Hydroplanes are right out. Way too dangerous.
90 - Stanley joins the campaign to get everyone assigned a uniform for universal peace and contentment.
Further in a different direction, though, it appears.
Also, I don't really get the argument from carry-on ability. What you're saying is that it's okay if people who are big and strong try to jam oversized luggage into the overhead bins? What about people with light yet bulky items? They can cram away?
Here, for example, is an "ultra light weight", nominally carry-on bag that weighs eight pounds, will generally exceed carry-on dimensions when packed, and uses up a decent portion of its volume on the framing to connect wheels, bag, and dragging handle. Get rid of the wheels and the frame and you can fit the same amount of stuff into a significantly smaller, lighter package.
Also, "fits neatly in the overhead bin" should not mean "takes up most of an overhead bin all by itself", with wheels or without.
The multitudinous problems of air travel cannot be fixed incrementally. Who dares to become the Malcom McLean of human transport?
And yes, huge duffels are also bad, and basically rectangular shape is good. But there are small duffels like that.
Wheeled carry-on bags that can only fit in the overhead bin if placed there in landscape rather than portrait orientation should be taken out and shot.
Also, "fits neatly in the overhead bin" should not mean "takes up most of an overhead bin all by itself", with wheels or without.
Well, yes. Which is why the fact that wheeled carry-on luggage is designed to fit perpendicular to the bin is nice.

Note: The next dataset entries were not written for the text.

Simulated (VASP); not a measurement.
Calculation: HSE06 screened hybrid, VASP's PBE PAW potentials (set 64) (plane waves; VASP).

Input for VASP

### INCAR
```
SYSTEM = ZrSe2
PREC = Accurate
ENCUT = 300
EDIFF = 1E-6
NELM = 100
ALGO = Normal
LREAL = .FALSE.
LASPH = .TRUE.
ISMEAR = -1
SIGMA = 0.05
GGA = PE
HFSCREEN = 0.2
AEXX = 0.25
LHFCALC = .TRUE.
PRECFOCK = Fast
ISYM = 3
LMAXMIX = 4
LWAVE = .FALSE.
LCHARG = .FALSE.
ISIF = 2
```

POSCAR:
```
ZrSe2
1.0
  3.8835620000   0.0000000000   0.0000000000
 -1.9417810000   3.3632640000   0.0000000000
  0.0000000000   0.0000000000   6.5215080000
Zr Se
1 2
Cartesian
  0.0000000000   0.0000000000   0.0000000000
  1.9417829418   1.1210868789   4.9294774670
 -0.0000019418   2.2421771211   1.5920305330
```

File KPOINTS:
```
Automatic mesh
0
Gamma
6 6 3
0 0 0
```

I will say, in your defense, that it is very annoying when people have "expandable" rolling luggage which is designed to fit into an overhead board when not expanded, who cram every extension pocket full to bursting and then try to put it in the bin. But again, I blame the people, not the wheels.
In general, anything, be it wheeled luggage, unwheeled luggage, golf clubs, rolled up posters or small children, that can only fit in the bin in landscape orientation should be shot.
I like my wheeled bag.
Also, to the above discussion re the census, the radio ads I hear regarding census compliance make me kinda nervous. On foreign language radio they keep emphasizing that it is impossible that the census data will ever in a million years be used against the participant, and I'm really? History says otherwise, right?
History says otherwise, right?
Not so far as I know. Census takes confidentiality very seriously, which tends to piss off some of the other agencies (and researchers, etc.) who might like to use some of their data.
Which is why the fact that wheeled carry-on luggage is designed to fit perpendicular to the bin is nice.
Dunno, but I've seen a hell of a lot of wheeled bags turned sideways and stuffed in on recent flights. A lot of airplanes, including big ones, don't have as much overhead bin space as one might hope for.
Dunno, but I've seen a hell of a lot of wheeled bags turned sideways and stuffed in on recent flights.
See: people are idiots.
I don't know why airlines don't just get rid of the overhead bins altogether. "If it won't fit under the seat in front of you, check it" is a much cleaner and easier rule, with less potential for inter-passenger conflicts. And the space that's currently used for overhead bins could be converted into additional seating, which would help the airlines boost revenue.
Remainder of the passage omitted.